The Ultimate Guide to Northern Right Whale Watching in Florida
The northern right whale is slowly recovering from near extinction – slowly, as in 5 mph and a new calf every three years.
Manatees may be the most lovable and panthers the rarest, but Florida's biggest endangered mammal may be one you didn't know about – the Northern Right Whale.
Right whales, which can grow to 70 tons and 55 feet long, are sighted every winter off the Atlantic coast between Jacksonville and Cape Canaveral. Hundreds of volunteers, plus visitors and residents of the northeastern coast, get the thrill of about 75 whale sightings between December and March each year.
Scientists estimate that there are only 490 right whales in existence, but thanks to a decade's work of volunteer whale watchers, that number is on the rise.

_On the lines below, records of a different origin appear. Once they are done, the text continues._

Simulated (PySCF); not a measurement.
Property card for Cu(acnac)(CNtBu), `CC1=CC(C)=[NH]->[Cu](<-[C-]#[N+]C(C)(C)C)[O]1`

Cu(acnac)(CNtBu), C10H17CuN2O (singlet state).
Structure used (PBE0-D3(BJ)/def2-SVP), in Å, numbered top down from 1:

Frank Gromling, a volunteer and resident of Beverly Beach (just north of Flagler Beach) was the first volunteer in the first year of the Marineland Right Whale Project. That was 2001 and scientists then estimated there were 325 right whales.
"I get a thrill out of every single one I've seen, and I've probably seen 250 or more," Gromling said. "Every time I see one, it is like the first time. I consider it special – very special."
Right whales spend the summer off New England and Nova Scotia. In November, some of the females, a few adult males and assorted juveniles migrate south for the winter. By December, they're acting like tourists, lolling around the beaches off Florida's northern coast. The whales, however, are here on serious business: Some of the females are pregnant and it is in these waters that northern right whales give birth to calves and nurse them. In March, it's time to head north again.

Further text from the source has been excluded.